On July 10th, as members of Crimea’s 10,000-strong Jewish community gathered to pay homage to their ancestors massacred by the Nazis in 1942, they found the event had been taken up a notch. Being the first Remembrance Day, as the event is called, that has taken place in Russian-controlled Crimea, Moscow pulled out all the stops, financing the entire event and facilitating the arrival of rabbis and other visitors from around the world. One day earlier, President Putin himself even met with top rabbis from across Europe, thanking them for their constant struggle “against all manifestations of the Nazi ideology and any attempts to revive it.”
Critics of the Russian president denounce this heavily mediatized support of the Jewish community as opportunistic posturing, though few of Crimea’s Jews seem to mind. Anti-Semitic vandalism in the region had been increasingly commonplace as Ukraine slipped further into political instability earlier this year, including one incident where two pig heads were placed on a synagogue in Sevastopol. Now, a Russian security detail protects the city’s monument to the Crimean Holocaust. Warnings against a neo-Nazi renaissance in Europe have long been part of the Kremlin’s talking points - points that critics dismiss as Russia’s attempt to justify its military action in Ukraine. But what if there was some truth in these warnings? A revival of fascist tendencies is certainly against the interests of all countries, Russia and the United States included. Let us look at the facts on the ground.
Fascism, a French affair
France raised eyebrows earlier this year as the legislative and then European elections confirmed the dominant presence of the country’s right wing Front National (FN) party. The FN’s firebrand leader Marine le Pen has gone to great lengths to differentiate her party from other right-wing parties in Europe that clearly fall under the ‘neo-Nazi’ label. Her party is certainly one of the more moderate ones in the mix (though her father and Honorary Chairman of the party, Jean-Marie le Pen, recently caused uproar for suggesting a Jewish singer that was critical of him should be cooked in an oven – a clear allusion to the crematoriums of Dachau).
What is most worrying about the FN, though, is not only the constant stream of anti-Semitic outbursts from its members but its public policies. Best defined as ‘populist,’ the FN has devised a political platform composed of measures both from the nationalist right (military rearmament, anti-Americanism, stemming immigration…) and the socialist left (re-industrialization, trade tariffs, large-scale transfer of authority to the state). This potent political cocktail of nationalism and socialism is reminiscent of the most infamous National Socialist party. Fearful of economic crisis, the FN leads its followers to believe that outside forces such as the United States or the ‘Zionist media complex’ are the source of all problems and proposes a return to the state, the ‘nation,’ as a solution. As any lay historian is well aware, however, little good has ever come from ceding individual freedom to state in return for ‘security.’
Fed up with democracy
In the early 1930s, it was a prolonged economic crisis exacerbated by a series of inane technocratic governments that drove hordes of Germans from the Weimar Republic into the arms of the Nazis. For far too many Germans, democracy had come to mean nothing more than political and economic dysfunction. In this context, a strong state that promised material comforts for all and promised to restore national pride was appealing for many.

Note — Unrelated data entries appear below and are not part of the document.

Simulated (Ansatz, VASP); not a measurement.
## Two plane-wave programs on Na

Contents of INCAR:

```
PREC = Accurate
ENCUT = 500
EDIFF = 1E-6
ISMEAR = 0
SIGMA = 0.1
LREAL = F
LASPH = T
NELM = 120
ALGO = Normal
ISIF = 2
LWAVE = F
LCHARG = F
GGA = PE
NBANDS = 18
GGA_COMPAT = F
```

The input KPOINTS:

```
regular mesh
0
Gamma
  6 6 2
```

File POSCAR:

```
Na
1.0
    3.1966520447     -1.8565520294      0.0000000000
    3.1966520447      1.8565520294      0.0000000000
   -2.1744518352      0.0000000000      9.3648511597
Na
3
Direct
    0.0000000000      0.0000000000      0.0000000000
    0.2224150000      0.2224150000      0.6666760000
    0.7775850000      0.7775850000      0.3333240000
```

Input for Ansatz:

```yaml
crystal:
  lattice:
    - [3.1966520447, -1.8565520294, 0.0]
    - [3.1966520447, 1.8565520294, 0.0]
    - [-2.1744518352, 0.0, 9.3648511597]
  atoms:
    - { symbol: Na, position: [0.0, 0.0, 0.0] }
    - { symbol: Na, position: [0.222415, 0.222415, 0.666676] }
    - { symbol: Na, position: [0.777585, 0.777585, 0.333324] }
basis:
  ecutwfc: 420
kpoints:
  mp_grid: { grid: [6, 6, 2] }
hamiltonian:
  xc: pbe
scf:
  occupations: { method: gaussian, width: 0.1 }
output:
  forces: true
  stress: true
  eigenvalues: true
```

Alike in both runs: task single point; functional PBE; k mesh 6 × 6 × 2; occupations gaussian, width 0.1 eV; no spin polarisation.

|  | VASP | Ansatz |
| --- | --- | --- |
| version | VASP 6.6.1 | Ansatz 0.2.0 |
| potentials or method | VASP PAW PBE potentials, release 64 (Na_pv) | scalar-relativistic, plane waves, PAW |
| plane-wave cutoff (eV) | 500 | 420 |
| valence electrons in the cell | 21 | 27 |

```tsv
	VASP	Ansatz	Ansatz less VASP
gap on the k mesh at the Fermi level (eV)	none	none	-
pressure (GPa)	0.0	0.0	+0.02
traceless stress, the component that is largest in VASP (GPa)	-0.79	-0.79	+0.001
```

One doesn’t have to look far to see the parallels to European society today. Under the tutelage of the faux democratic European Union, which has imposed harsh austerity measures on countries such as Ireland, Portugal and Greece, citizens are feeling increasingly angered by their governments’ seeming inability to stand up for themselves. The general sentiment in these countries that one is suffering from poor economic decisions taken in Brussels upon which normal citizens have no say can only fuel nationalist sentiment and the desire for the state to seize more control.
In Greece, the openly racist Golden Dawn party, whose symbol looks like a mangled swastika, regularly decries cuts to public sectors jobs and undertakes large scale food distribution to any ‘ethnic Greeks,’ a move that says ‘if you the people grant us political power, we will take care of your needs.’ In May’s European elections, Golden Dawn gained 9% of their country’s vote, considerable for an explicitly neo-Nazi party that publicly carries out Hitler salutes during its marches.
Hungary is another case in point. In the May elections, far-right party Jobbik gained 15% of its country’s EU vote and 20% of the vote in Hungary’s April 2014 national elections. On their website, Jobbik blames “global capitalism” for the woes of poor Hungarians and “tailoring the economy through controls” (i.e. increasing regulation) is what will lead to an increase in living standards. What is needed is a “state capable of promoting national economic actors,” protecting “strategic national assets” and facilitating the “redistribution of wealth,” Jobbik argues. In Hungary as well, nationalism is married with socialist economic policies in a distinctly fascist blend.
Rather than being dismissed as outliers, these case studies should be seen for what they are: the seeds of a national socialism akin to the ideology that swept Germany in the 1930s. Europe and the United States would be wise to tend to this trend. As Santayana’s timeless adage goes, those who cannot remember the past are condemned to repeat it.